In 1966, when he was 3, Wee Wong moved to Vancouver from Hong Kong with his family, and it didn't take long for him to pick up his first skateboard.

"It was '72, I think I was about 9 years-old," he says. "That's when the Cal 240s [find that skateboard here] started coming out, and I got my first one at Woodward's in Gastown."

Wee started rolling with a small, core group of Vancouver skaters that included Skull Skates' PD, Rob Nurmi, Cory Campbell, Niko Weiss, Kevin Harris, and Don Hartley. By 1979, Wee and a few others would appear in Skateboarder magazine. Once vert skating began to slow down in the beginning-‘80s, Wee decided to take a long hiatus from skateboarding in order to build his auto mechanic career and eventually his one-stop shop, Auto Repairs R ‘Wee' [1115 Kingsway, East Vancouver].

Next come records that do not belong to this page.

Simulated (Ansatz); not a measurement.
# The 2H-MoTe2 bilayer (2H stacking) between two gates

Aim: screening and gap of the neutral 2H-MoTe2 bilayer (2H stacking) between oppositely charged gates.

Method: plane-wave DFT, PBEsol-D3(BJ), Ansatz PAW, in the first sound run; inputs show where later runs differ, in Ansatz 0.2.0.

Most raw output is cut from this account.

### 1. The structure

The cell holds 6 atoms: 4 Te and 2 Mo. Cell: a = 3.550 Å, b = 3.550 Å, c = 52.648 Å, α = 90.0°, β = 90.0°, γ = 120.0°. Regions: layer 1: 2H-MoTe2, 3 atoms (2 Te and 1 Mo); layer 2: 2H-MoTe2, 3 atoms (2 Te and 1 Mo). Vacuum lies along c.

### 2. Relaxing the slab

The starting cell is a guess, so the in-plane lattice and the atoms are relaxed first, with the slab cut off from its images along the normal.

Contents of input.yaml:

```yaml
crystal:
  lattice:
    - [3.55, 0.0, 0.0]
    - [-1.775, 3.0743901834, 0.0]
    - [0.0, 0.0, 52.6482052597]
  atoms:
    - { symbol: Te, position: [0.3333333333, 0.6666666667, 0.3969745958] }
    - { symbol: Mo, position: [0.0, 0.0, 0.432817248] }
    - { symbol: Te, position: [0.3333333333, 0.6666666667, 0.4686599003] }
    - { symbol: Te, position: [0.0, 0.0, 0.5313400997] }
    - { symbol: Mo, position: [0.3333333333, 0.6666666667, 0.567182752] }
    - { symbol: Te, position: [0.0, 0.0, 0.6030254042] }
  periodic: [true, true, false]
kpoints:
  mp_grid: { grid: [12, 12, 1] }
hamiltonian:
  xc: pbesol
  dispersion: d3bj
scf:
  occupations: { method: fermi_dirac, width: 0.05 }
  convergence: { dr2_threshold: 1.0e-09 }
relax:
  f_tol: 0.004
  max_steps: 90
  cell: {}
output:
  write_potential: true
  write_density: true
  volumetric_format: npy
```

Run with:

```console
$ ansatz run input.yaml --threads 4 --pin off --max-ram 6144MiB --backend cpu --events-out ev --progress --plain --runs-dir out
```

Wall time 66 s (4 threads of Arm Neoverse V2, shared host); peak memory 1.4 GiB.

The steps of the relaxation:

However, the saying, "Once a skater, always a skater" holds very true with the 46 year-old, who got back on-board about 7 years ago and ties it into his business.

"Tiles and pool coping, that's my thing," Wee Wong explains during our interview. "I don't grind that much, but I like it to be on pool coping when I do [laughs]."

What did you skate back in the early ‘70s?
'72 was pretty much the beginning of skateboarding. It was the second wave when urethane wheels came out, and we were basically just riding around on the streets. There was the early freestyle tricks we used to do, the stuff that Kevin Harris still does. We used to do the high jump, the long jump, and that sorta stuff – a lot different than skating today. The West Van bowl was built around '75, and it was the first, but it's buried now. Seylynn came along after that, and there was the Skateboard Palace in Burnaby...

Were you sponsored at the time?
I wouldn't say sponsored, but I used to get a lot of stuff from this shop called Nippon Cycles downtown on Denman and Georgia. They'd give me boards and stuff to test and try out. Now I'm sponsored by BLVD Skateshop. Kevin [Kelly] comes here and supports me, so I try to support him however I can. Keep things within the friends, you know?


Wee Wong, frontside tail-block – late-'70s.

How did your photo in Skateboarder come about?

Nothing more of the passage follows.